A quiet evening in was disturbed when images emerged on twitter of a 1st winter male Pied Wheatear on the seawall of Meols, Cheshire! A first for the county and the first BBRC Wheatear sp. to occur on the Wirral peninsula following multiple Desert Wheatear in Lancashire and North Wales. Given it was a county tick I couldn’t afford to miss out on and I had my day off university, it was time to hit the road for another trip back home to nail this stonking bird…and to collect a Eurasian Woodcock which had been blown out the sky by fireworks the night previous.
One of the best aspects of twitching is for me the socialisation of it. Indeed it was brilliant to meet up with some of the Wirral gang and a few faces I hadn’t seen in a while such as Eddie Williams, Jeff Clarke, Steve Hinde, Allan Conlin, Rob & Fiona Bithell and Bardsey’s very own Steve Stansfield. But this bird, it was something else! From the images that had been posted on Dee Estuary Birding, the bird seemed to be showing well. But on arrival it was just simply ridiculous, at one point when I was catching up with S. Stansfield it flew towards and landed several inches away from it, close enough to to pick up yourself. It’s the best bird I’ve seen in the county this year. But it’s a shame to hear that as I’m writing this report a small group of photographers have placed down meal worms in order to get ‘the views they want’, when there is no need for it. It’s worth mentioning that during the five hours I was on site, not a single person brought out or even suggested the ideal of putting out artificial food.

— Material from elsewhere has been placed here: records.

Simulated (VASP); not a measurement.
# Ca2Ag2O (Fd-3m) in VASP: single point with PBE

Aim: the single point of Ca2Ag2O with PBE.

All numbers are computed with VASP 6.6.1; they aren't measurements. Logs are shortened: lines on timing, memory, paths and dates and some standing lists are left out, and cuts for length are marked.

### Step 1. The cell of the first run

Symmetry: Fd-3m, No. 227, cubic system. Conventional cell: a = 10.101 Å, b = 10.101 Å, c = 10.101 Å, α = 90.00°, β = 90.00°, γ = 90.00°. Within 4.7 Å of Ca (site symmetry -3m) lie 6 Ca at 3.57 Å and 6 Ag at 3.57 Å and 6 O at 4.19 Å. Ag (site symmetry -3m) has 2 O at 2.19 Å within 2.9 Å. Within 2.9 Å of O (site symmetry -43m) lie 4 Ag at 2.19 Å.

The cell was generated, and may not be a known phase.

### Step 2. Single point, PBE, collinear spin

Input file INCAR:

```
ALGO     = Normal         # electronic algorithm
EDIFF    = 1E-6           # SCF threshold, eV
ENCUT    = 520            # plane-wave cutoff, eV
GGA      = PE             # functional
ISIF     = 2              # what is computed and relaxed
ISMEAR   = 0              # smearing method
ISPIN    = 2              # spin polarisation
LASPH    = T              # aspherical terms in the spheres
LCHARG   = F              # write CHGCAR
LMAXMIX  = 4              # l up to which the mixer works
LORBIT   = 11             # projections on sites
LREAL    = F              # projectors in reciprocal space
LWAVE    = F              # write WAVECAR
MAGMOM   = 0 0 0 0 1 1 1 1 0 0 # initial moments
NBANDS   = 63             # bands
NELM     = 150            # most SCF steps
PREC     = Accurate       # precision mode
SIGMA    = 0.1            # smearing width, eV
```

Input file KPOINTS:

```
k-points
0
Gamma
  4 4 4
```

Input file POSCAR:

On another note, it had been suggested by a few later on that this ‘Pied’ Wheatear, could infact be the much rarer ‘Eastern’ Black-eared Wheatear due to its boarder black tail band. But as much as I wish it was one, I’m afraid it’s not as the black tail band does fit within variation that is shown Pied populations and others features that are pro Pied include the black throat extending to the scaps and the base feathers to the mantle are black.
Once the rain front hit it was time to call it a day and head back home to collect a Eurasian Woodcock that had been taken out by fireworks, before getting the train back up to Carlisle in preparation for a full day of Uni.